I am SINGLE.
I love ME.
I am not looking for a relationship.
In fact, I’m looking to avoid a relationship at this point.
2012 – my year of JOY. And part of that joy is going to be in being single.
One thing I learned after my divorce in 2010, I had lost me in the 22 years of being married. We ALL do this in relationships. HOSSO (he or she significant other) doesn’t like our nails with color on, so we get those nails done in a French manicure all of the time. Those cute little airbrushed designs on the nails? Nope. Tattoos, what you have is what you get, HOSSO doesn’t want you to get anymore, or maybe doesn’t care for your choice of designs so you don’t get the desired ink. Feel there are situations where using the word FUCK is appropriate (outside of the bedroom)? HOSSO doesn’t like that word so you just don’t use it.
These are minor things really but over time we all make changes, burying parts of ourselves to please our HOSSO. I looked in the mirror at the end of the marriage, after moving out, and realized the person looking back at me was a complete stranger. Oh she looked familiar, but I didn’t really know her anymore. I had buried so much of myself that I was a screwed up mix of a person that looked like I had melted in the kiln, I wasn’t recognizable any longer. Heck maybe that is why the marriage didn’t work out after 22 years, I kept trying to adapt to my HOSSO’s specifications instead of standing up and being ME from day one.
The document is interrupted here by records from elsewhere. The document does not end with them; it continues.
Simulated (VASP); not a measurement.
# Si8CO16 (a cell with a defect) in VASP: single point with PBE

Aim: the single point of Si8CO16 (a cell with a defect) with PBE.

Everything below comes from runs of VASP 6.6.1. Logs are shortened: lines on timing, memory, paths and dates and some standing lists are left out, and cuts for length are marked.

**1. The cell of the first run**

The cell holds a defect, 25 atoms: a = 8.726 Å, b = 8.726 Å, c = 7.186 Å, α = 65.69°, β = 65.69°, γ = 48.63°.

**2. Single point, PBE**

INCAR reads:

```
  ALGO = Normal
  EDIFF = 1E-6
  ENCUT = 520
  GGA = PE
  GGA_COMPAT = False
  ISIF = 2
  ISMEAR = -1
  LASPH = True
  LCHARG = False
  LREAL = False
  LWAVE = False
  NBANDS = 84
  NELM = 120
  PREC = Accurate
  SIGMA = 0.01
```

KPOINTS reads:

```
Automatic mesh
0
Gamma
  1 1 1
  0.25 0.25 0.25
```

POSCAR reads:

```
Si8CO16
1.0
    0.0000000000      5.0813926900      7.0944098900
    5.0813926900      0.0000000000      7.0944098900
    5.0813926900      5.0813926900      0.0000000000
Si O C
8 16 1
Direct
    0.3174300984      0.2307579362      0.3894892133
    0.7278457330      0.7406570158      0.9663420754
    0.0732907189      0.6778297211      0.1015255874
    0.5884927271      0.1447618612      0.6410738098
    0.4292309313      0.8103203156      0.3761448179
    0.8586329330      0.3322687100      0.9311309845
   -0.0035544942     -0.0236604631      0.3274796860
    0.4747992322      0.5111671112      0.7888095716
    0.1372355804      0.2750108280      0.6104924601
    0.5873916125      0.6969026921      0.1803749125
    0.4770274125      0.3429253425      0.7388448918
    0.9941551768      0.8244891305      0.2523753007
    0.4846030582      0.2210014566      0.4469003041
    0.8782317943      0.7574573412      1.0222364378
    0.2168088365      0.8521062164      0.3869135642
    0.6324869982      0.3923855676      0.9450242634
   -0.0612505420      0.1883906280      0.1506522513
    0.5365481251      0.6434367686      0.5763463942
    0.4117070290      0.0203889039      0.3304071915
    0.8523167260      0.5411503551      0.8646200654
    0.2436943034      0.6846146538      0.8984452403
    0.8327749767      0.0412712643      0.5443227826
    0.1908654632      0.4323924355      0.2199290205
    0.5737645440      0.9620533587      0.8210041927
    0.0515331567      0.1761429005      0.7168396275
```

In peeling back those layers to find the real me underneath, I’ve learned a LOT. Baggage is not a bad thing. We all have baggage we drag through life. You know what? I opened mine up and took a long hard look. I even went as far as to pull out some of the items and put them back ON. See, every experience in life is in those suitcases we pull along with us. It is who we are and it is not a bad thing to have baggage. If we dumped it all, then all that is left is the empty shell of the vessel that is us. The canvas would be white and blank and BORING! I don’t want to be dull, I want to be ME. And ME is in all of that baggage.
I’ve decided that in order to really free myself from any remaining layers piled on me, I need to take a year to just enjoy being Marti. Marvelous, wacky, destined for old maid/crazy cat lady status, MARTI. For 2012 I do not want a relationship. I want to enjoy being just me. Not Marti & ______ (fill in the blank with whatever male counter part name). I want to embrace being the odd woman out, the 5th wheel. I have plenty of male friends I can go hang with for a football game, a beer, dinner or whatever. But I do NOT want to date anyone, I don’t want to be known as anyone’s woman, girlfriend, or significant other. Being single is my CHOICE. I can have a relationship, long term if I so chose. But my choice for now is to just be single, sassy, marvelous ME!
I’m going to start a new category and page on my blog, Sassy & Solo – reasons why being single ROCKS.
The Marvelously Sassy One! yes that will be my new, crazy cat lady name.